Rwandan gospel singer Albert Nabonibo who recently came out as gay has been forced to resign from his job.
Nabonibo told the BBC that he was pushed by his employers to resign from his accountancy job two weeks after his revelation.
Homosexuality is not criminalised in Rwanda, however, same-sex marriage is not allowed.
The well-known gospel singer, in August, faced backlash after coming out as a gay man during an interview on a Christian YouTube channel.
Nabonibo, at the time, said he was compelled to come out because he wanted to live a normal life.
Despite what he described as the horrible treatment he received from relatives and friends, Nabonibo said: “there is no going back.”
“It’s so sad to see people you know abusing you.”
“There is a long list of [gay people] in your midst and they include pastors or churchgoers,” he said.
“This pretence encouraged me to speak out.”
Recently, he mentioned that he was scared he will be sacked from his job due to his sexuality and the outrage that followed his revelation.
“I was good at my job, but when fellow employees saw the story they started hating me, then my bosses pushed me to resign,” Nabonibo told the BBC.
Being gay is not illegal in Rwanda but homophobia persists in the East African country.
Although some African countries are slowly accepting same-sex marriages, many are still very categorical in their denunciation of the idea. Some have even made it a capital offence punishable by death – Mauritania, Sudan, southern Somalia and northern Nigeria.
Many members of the LGBT community in these countries have been forced to hide their sexuality while others have fled their homes for fear of being attacked.
In Uganda, for instance, same-sex relationships have been illegal since British colonial rule, and in neighbouring Tanzania, the situation is no different.
As political landscapes continue to change across the continent, new ideologies are slowly taking shape and societies are becoming more accepting as far as embracing same-sex relationships is concerned.
In January, this year, Angola shed the divisive “vices against nature” provision in its law, widely interpreted to be a ban on homosexual conduct.

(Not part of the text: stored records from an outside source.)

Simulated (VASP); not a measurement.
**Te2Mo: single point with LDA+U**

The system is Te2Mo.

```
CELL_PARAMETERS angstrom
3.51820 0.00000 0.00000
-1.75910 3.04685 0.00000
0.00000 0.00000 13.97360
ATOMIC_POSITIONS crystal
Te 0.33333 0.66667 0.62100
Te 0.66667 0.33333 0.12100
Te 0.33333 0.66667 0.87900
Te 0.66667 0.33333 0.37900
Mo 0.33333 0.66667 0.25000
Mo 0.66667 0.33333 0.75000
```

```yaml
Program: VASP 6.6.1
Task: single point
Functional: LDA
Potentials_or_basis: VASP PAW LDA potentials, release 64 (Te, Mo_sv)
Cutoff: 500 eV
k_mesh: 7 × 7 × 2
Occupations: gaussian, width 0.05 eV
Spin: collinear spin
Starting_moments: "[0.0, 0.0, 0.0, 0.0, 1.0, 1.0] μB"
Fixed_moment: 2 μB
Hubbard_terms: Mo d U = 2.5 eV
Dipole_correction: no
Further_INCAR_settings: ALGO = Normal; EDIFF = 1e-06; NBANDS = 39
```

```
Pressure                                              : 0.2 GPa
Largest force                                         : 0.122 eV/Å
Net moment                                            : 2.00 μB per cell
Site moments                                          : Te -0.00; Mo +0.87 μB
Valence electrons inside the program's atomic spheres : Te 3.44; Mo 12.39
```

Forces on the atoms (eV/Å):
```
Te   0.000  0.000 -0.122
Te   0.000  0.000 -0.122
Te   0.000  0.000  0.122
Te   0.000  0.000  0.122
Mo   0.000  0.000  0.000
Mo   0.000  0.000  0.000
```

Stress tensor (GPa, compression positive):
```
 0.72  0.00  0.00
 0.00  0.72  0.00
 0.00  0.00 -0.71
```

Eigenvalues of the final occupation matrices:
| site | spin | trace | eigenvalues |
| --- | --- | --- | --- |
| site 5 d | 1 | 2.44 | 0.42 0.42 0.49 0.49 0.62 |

The changes were made on January 23 when the oil-rich southern African country parliament adopted its first new penal code since it gained independence in 1975 and removed the “vices against nature” provision that it inherited from its Portuguese colonizers.
There had been no known prosecutions under the law, but the “vices against nature” provision tended to place the lives of LGBT people in Angola under scrutiny.
Five months after Angola adopted the new penal code, Botswana also discarded its colonial-era law that frowns on consensual same-sex relations.